Anne Coldiron, Professor (Ph.D., University of Virginia), specializes in late-medieval and Renaissance literature, with publications on such authors as Chaucer, Spenser, Sidney, Shakespeare, Donne, and Milton. Because of her research focus on French-English literary relations, translation, and early printing, she joined FSU's interdisciplinary program in the History of Text Technologies in Spring 2007.

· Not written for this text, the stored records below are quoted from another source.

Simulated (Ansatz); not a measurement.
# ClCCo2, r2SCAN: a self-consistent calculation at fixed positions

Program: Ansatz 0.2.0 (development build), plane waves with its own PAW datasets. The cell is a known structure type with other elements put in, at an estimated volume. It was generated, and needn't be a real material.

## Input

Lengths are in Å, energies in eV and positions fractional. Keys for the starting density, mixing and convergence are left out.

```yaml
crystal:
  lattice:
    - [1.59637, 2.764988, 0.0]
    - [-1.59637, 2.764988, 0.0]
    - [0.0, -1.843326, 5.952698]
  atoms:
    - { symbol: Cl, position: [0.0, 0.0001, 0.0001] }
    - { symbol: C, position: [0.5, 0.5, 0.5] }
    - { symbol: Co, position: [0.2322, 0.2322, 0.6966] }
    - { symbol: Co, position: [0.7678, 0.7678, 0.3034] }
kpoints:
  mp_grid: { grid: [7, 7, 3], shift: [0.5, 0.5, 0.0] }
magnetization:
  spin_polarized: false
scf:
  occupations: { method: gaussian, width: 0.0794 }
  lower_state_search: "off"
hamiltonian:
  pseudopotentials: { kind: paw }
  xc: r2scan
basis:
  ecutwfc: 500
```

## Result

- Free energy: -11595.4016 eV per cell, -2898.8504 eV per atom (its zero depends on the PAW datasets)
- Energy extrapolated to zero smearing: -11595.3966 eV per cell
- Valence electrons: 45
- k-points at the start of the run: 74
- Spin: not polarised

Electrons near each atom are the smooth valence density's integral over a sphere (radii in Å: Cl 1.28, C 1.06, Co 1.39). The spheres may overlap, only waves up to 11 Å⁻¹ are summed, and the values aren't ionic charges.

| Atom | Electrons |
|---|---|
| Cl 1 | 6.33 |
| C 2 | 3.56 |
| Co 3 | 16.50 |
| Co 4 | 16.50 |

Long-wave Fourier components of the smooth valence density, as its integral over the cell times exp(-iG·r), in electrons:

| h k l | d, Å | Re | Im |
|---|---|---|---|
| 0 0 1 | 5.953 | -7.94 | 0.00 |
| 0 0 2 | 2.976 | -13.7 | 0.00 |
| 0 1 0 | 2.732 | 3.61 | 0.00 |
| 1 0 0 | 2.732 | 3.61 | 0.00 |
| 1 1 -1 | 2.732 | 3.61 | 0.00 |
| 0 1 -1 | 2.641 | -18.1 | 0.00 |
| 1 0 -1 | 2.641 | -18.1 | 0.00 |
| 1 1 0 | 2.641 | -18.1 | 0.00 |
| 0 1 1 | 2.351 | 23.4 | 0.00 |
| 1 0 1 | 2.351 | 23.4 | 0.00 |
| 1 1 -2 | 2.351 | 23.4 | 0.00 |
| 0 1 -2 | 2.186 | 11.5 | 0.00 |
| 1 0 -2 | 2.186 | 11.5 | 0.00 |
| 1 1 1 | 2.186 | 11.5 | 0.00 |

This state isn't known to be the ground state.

Her first book issues a strong challenge to traditional literary periodization and canons by examining the large, tri-lingual oeuvre of a 15th-century French poet, Charles of Orleans. Her second book, English Printing, Verse Translation, and the Battle of the Sexes, 1476-1557 (2009), treats popular verse translations of French gender discourses that appeared in the formative early decades of printing in England. Her new book project, Printers Without Borders: Translation, Textuality, and Tudor Literary (Trans)Nationhood, studies the early English printers' and translators' complex, resistant appropriations of foreign texts.
Coldiron has held two NEH research fellowships, in 1998-1999 and in 2010. She held a Folger Shakespeare Library long-term fellowship in 2011. She has won Folger short-term fellowships and an ATLAS grant, and in 2002-3 she was a Kluge fellow in the Library of Congress.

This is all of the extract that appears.